The legendary Richard Donner gifted us with the beloved '80s movie The Goonies in 1985. We devoured every scene, quoted every line, begged our friends to do the truffle shuffle. We fell in love with our misfit Goonies, and rooted them on as they tried to save their homes. We cheered in triumph as they took down the Fratellis! We loved seeing the escaped gorillas terrorizing the town in Troy's stolen Mustang. (Record scratch!) Did I lose you in our reverie? I'm not monkeying around! In a mini-documentary just released, aside from the well-known deleted octopus scene, we see among other bizarro deleted scenes, Bertha and Bonzo, the gorillas who found a way to escape the zoo after our young heroes shake those plumbing pipes. See for yourself!

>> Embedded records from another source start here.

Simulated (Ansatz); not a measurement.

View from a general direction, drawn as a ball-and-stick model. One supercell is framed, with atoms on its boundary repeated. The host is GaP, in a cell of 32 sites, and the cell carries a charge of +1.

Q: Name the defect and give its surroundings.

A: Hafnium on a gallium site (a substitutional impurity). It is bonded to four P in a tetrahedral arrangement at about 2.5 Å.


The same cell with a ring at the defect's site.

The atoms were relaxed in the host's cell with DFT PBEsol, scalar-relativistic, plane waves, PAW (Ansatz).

While actual gorillas weren't cast, they did use Rick Baker's creations that were laying around from his last movie Greystoke: The Legend of Tarzan, Lord of the Apes. When I'm not busy writing about adopting creepy dolls, I need to write an entire thesis on Baker's career. An American Werewolf in London, Michael Jackson's Thriller, Harry and the Hendersons, Coming to America, this list goes on! He shaped our little malleable minds!
Back to the point! Greystoke: The Legend of Tarzan, Lord of the Apes was a flop, and they had these great costumes, so they did a little upcycling. Producer Spielberg was so passionate about the gorilla subplot, that Donner told him, if he wanted it that bad, he could direct it himself. Whoa. The gorilla storyline was to have a huge impact on the final cut. At the end, where we all know they are saved by the jewels found by Rosalita (Lupe Ontiveros), seaside, in the heartwarming reunion of the families, Spielberg's ending takes place in front of Mikey's house with the gorillas showing up in Troy's car? We also see Sloth dressed like he's about to do a set at The Comedy Store, with a wacky Hawaiian shirt and blazer, functioning as part of Chunk's family. I'm having a fever dream. It is later revealed in the novelization that Sloth was given a Bar mitzvah and a proper name.
As for the notorious beaked-octopus? Everyone agreed that it looked too silly to be seen as menacing. With a run time coming in at an hour and 54 minutes, they were already pushing the limits of the norms, as well as a kid's attention span. Donner to the rescue! He cut a lot.
The maker of the doc mentions a few times the differences in what's on his The Goonies VHS tape purchased from the video store, and what he had taped off of cable. If you watch the entire 15 minute examination of The Goonies deleted scenes, I think you'll be with me, when I say, I remember seeing some of these scenes. But only after seeing them now. Clearly they didn't impact the film by being excluded. He encourages you to bust out those old movies you taped off the tube as a kid. You might just find some forgotten gems of your own.